RapidIO is an open-standard, switched fabric designed by industry leaders specifically for developers of data center computing, wireless infrastructure, edge networking, storage, scientific, military and industrial equipment. RapidIO technology delivers the reliability, cost effectiveness, performance and scalability required for these application areas — as well as offers a broad ecosystem of partners and suppliers, with products and solutions available for your designs today. As shown below, the RapidIO standard roadmap is well attuned to the changes affecting system designs, ensuring RapidIO technology will meet your future system needs.
The RapidIO standard is defined in three layers: logical, transport and physical. The logical layer defines the overall protocol and packet formats. This is the information necessary for end points to initiate and complete a transaction. The transport layer provides the necessary route information for a packet to move from end point to end point. The physical layer describes the device level interface specifics such as packet transport mechanisms, flow control, electrical characteristics, and low-level error management. This partitioning provides the flexibility to add new transaction types to the logical specification without requiring modification to the transport or physical layer specifications.

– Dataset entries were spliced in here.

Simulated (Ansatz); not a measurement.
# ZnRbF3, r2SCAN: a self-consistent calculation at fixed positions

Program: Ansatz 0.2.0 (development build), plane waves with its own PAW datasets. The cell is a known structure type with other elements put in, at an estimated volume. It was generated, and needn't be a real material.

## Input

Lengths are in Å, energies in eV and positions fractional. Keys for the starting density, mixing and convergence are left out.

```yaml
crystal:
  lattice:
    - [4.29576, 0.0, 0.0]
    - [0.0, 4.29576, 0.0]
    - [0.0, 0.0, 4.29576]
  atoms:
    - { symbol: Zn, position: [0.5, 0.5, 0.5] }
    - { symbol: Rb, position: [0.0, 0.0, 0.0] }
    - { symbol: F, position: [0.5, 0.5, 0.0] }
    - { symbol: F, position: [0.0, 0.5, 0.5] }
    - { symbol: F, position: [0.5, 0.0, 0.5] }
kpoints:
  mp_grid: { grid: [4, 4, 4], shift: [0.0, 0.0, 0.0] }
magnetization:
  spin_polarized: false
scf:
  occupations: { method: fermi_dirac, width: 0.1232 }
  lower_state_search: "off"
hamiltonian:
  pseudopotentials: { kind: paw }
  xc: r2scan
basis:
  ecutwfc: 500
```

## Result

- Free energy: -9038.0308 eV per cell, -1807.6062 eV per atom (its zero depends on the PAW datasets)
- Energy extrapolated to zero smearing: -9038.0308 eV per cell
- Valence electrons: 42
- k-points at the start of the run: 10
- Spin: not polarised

The RapidIO standard supports a number of capabilities that enable RapidIO to serve as a communications fabric, such as the extensions defined in the Data Streaming logical layer specification and the Multicast specification. The Data Streaming logical layer consists of two parts: Phase I, which delivers the Interworking specification and Phase II which delivers the Traffic Management specification. The Interworking Specification defines how other protocols (such as PCI Express and Ethernet) can be encapsulated and transported seamlessly through the RapidIO fabric.
Quality of Service
Quality of service is an inherent part of the RapidIO specification, implemented directly in hardware and enabling traffic to be classified into as many as six prioritized logical flows. While the mechanism for forward progress in the fabric relies upon ordering rules at the physical layer to give responses higher priority, the degree to which prioritization results in lower average latency or jitter for a particular flow is specific to the actual implementation. For example, more aggressive switches might make ordering decisions based upon a flow’s priority, source, and destination ID fields while less aggressive designs might only utilize the priority field.
QoS also affected by specific fabric arbitration policies. While the specification explicitly defines prioritized flows, developers are free to choose the particular arbitration policies to put into place to prevent starvation of lower-priority flows, such as the well-known leaky-bucket scheme. As even the least aggressive design must support these mechanisms, higher-priority flows are guaranteed to demonstrate better lower-average latency.
For applications requiring even more aggressive and effective QoS, advanced flow control and data plane capabilities are available. The RapidIO protocol defines multiple flow control mechanisms at the physical and logical layers. By managing physical layer flow control at the link layer, short-term congestion events are effectively managed for serial and parallel applications using both receiver- and transmitter-controlled flow control. Longer-term congestion is controlled at the logical layer using XOFF and XON messages which enable the receiver to stop the flow of packets when congestion is detected along a particular flow.
Receiver-only flow control, where the transmitter does not know the state of receiver buffers and the receiver alone determines whether packets are accepted or rejected based on receiver buffer availability, results in packets being resent, creating wasted link bandwidth. Additionally, ordering rules require a switch to send higher-priority packets before resending any packets associated with a retry, aggravating worst-case latency for lower priority packets.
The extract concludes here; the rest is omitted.